Wednesday, February 15, 2017

Henry Beasley keeping track of operator assaults

Transit worker assaults by the numbers:

Here are the updated numbers: (as publicly reported)
 The numbers: As stated in the general public
• 2010 – 34
• 2011 – 26
• 2012 – 19
• 2013 – Nothing said publicly but more than 11 at the time of the assault in North Portland.
• 2014 – 28
• 2015 – 41
• 2016 – 55
2017 – 6 as of February 15

In 2016 the company formed a joint labor/management committee on operator assaults.  The committee only accomplishments that the company had implemented is three partitions (not on in-service buses) displays on buses.  At the time of the committee forming the assault, the rate was at 19, and we ended the year with 55 total.  So far, a total of 42 attacks (since forming the committee) with no substantive changes to reasonably protect the transit worker in this system.

In 2013 the company made a statement:

If folks want to single out fares then here are stats to go with that assertion:

In 2012 the company decided to increase fares by 40 cents (for a regular ticket for an adult 17 yrs. and over). Before the increase in fares, there was a total of 79 assaults (that got publicly reported) from 2010 to 2012. The trend from 2010 to 2012 had shown a decrease in reported crimes before the increase happened.
 Since there were no accurate numbers for 2013, we only had 11 publicly reported at the time of the incident in Saint Johns. Which was already 58% up from the year prior, but since we do not have the numbers other than that, we cannot make an assumption on the total number.

 So if we take the number from 2010-2012 a three-year span, that’s 79 total publicly reported. If we then take the years 2014-present (excluding 2013), we have a total number of 101, post fare hike. That’s a whopping 79% increase in aggression towards front line workers who have nothing to do with the increase in the fares.
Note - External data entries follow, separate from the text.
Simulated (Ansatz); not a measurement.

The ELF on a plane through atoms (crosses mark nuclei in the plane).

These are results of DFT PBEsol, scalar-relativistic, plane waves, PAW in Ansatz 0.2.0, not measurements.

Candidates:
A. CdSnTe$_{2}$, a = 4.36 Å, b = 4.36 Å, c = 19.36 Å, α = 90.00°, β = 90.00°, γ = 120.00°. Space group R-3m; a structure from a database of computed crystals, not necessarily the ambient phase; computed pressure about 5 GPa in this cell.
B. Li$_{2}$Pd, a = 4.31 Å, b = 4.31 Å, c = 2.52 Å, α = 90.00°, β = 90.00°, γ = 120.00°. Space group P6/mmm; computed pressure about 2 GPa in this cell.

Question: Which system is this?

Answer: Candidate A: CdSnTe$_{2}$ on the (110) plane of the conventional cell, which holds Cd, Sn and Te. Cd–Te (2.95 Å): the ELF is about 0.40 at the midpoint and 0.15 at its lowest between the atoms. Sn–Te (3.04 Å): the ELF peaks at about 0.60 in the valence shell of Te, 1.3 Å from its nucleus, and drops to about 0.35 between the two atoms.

The company blamed the union contract and workers as the reason for the fare increases, which was simply not true. The company was instead taking a 3% raise in pay during this time, out of a slush fund called “contingency” worth $20 million; they were sticking it to the general public, and scapegoating the union as the villain.

While the union has never given any rebuttals to this assertion on increases in fares, there is a reason for the general public specifically the “transit dependent” to have aggressive behavior towards the frontline worker over fares. Their aggression would be better served to point their collective fingers at those who made the increases possible while enjoying the tax-payer money in raises in income.



Last night we had another incident out there on the road, where we had a physical / intimidation with contact on an operator unfortunately this type of stuff keeps happening so that would be #5 this month alone. And it ain't even spring yet.

One of the crimes that we have failed to really recognize is the crime of "menacing."


ORS 163.190 Menacing. (1) A person commits the crime of menacing if by word or conduct the person intentionally attempts to place another person in fear of imminent serious physical injury. (2) Menacing is a Class A misdemeanor.

Probation:  Usually
Jail:             Often

Be vigilant, be safe always communicate.